Any time I find myself in a library, the first thing I do is reflexively walk over to Dewey section 567.91 to see if there's any fresh content available for updating my personal brand. This is almost invariably a Quixotic adventure; 90% of the time the shelf contains the same books that I read 500 times when I was a kid; the other ten percent I'm presented with a collection of new but awful, brightly-colored, lowest common denominator dinosaur book-mill garbage publications, completely devoid of facts and with illustrations literally traced, poorly, from previous publications and then run through a couple photoshop filters and exclamation points everywhere, because apparently kids these days will bail out of any sentence if they sense that they're not going to be rewarded with the sweet payload of an exclamation point, justifying their efforts. So in summary the dinosaur book equivalent of today's cartoons. This is an entirely different but equally sad crisis.
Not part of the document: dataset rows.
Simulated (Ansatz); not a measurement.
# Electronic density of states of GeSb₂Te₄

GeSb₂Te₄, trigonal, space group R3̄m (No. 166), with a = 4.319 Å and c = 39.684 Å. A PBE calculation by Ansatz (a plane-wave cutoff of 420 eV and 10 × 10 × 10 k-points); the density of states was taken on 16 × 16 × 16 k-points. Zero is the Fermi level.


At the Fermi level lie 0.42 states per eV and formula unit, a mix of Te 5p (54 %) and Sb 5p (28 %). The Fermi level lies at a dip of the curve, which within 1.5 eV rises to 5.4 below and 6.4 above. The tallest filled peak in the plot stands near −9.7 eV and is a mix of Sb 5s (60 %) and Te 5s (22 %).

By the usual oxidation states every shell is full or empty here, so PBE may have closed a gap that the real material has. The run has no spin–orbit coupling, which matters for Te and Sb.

Imagine then, my surprise and joy when last week I chanced upon the holy grail of the library dinosaur aisle venture; a new How to Draw Dinosaurs book that I've never even seen or heard of. That library-specific, quietly excited dying crow noise welled up in my throat. I quickly checked it out using my mother's library card number and she will definitely be paying the fee for a non-returned book because it's a very slippery book and I'm sure to accidentally drop it into a vent or a suitcase or otherwise somehow "lose" it.
And this book is actually really, really good. It's almost too good. The process is a little bit like this:
Like the guy just comes flying out of the gates with these unapologetically organic curves and angles that are tricky enough for me to reproduce, let alone some poor ten year old who would be better served by at least a couple straight lines to hang things on and some geometric shapes to help understand why things are going where. But the illustrations themselves are pretty amazing, and the anatomy is surprisingly on point and up-to-date.
And I've run out of Norris-thing manifestations to post, and my next self-portrait is getting a little extra attention, so I'm just going to start posting these as I go through the book. There's nothing more enjoyable than exercising your own creative expression and vision, but there's something uniquely cathartic about just following instructions and giving your right brain a breather.
So, enjoy these. The book is How to Draw Incredible Dinosaurs and the fantastic illustrations are done by Juan Calle. Execution and extra zazz courtesy of me.
Hope everyone is enjoying their summer and doing well. Sidenote - incoming polyphasic sleep update soon.